California’s State-Run Retirement Savings Program Not Preempted By ERISA – 9th Circuit

A U.S. appeals court on Thursday said California’s state-run individual retirement account program for workers is not governed or preempted by the federal law on employee benefits, even if its mandatory contributions are “irritating or even burdensome” to some employers.

A unanimous three-judge panel of the 9th U.S. Circuit Court of Appeals said the CalSavers program created in 2017 is not an “employee benefit plan” under the Employee Retirement Income Security Act of 1974 because it is maintained by the state and does not require private employers to establish their own retirement plans.

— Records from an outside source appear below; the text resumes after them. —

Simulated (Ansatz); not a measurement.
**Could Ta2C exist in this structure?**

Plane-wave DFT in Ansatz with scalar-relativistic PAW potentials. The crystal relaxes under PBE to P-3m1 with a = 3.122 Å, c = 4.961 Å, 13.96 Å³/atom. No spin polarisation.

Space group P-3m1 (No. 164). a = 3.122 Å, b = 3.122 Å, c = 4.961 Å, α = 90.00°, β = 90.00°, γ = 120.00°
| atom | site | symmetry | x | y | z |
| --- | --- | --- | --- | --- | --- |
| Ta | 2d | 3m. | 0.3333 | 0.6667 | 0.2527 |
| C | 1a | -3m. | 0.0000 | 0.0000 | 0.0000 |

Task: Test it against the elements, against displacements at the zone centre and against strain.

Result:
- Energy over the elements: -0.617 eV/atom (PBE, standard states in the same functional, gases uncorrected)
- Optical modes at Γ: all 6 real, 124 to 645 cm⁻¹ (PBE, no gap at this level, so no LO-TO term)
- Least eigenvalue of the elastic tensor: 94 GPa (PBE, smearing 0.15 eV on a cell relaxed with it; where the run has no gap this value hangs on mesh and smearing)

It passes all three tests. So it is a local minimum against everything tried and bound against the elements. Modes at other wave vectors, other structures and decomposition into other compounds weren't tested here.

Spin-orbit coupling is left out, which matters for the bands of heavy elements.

The ruling, which rejected a challenge to the program by advocacy group the Howard Jarvis Taxpayers Association, marked the first time a federal appeals court has weighed in on whether state-run IRAs are preempted by ERISA. Several states have followed California’s lead by adopting similar programs.

“Nothing in law supports HJTA’s effort to recast ERISA’s preemption provision as a sword that would allow employers who do not offer their own retirement plans to thereby deprive their employees of the ability to participate in a state-run IRA savings program,” Circuit Judge Daniel Bress wrote.

Laura Dougherty, a staff lawyer at HJTA, which advocates for tax cuts in California, said the group is considering its options. The California State Treasurer’s Office, which administers CalSavers, did not immediately respond to a request for comment.

Workers in California whose employers do not offer retirement savings plans are automatically enrolled in CalSavers, though they may opt out. The program requires private employers to remit payroll deductions to CalSavers worth up to 5% of an employee’s pay.

As of October, more than 4,300 employers had registered for the program and nearly 90,000 workers had been enrolled, according to filings in the 9th Circuit case. More than one-third of eligible employees have opted out of enrollment.

HJTA and two of its employees in a 2018 lawsuit in Sacramento federal court claimed that CalSavers qualified as an employee benefit plan under ERISA, which preempts any state law that “relates to” a benefit plan.

U.S. District Judge Morrison England last year disagreed and dismissed the case. The hallmark of an ERISA-governed benefits plan is that it is established and maintained by an employer, which was plainly not the case for the state-run CalSavers program, the judge said.

HJTA appealed and the 9th Circuit on Thursday affirmed. ERISA preemption is broad, the court said, but does not extend so far that states are precluded from adopting any law dealing with employee benefits, even if it places requirements on businesses.

“When employers merely perform mandatory administrative functions in a government benefits scheme that do not require the employer to exercise more than a modicum of discretion, the employer … is not engaging in the type of conduct that ERISA seeks to regulate,” Bress wrote.

The panel included Circuit Judge Andrew Hurwitz and U.S. District Judge Clifton Corker of the Eastern District of Tennessee, who sat by designation.

The case is Howard Jarvis Taxpayers Association v. California Secure Choice Retirement Savings Program, 9th U.S. Circuit Court of Appeals, No. 20-15591.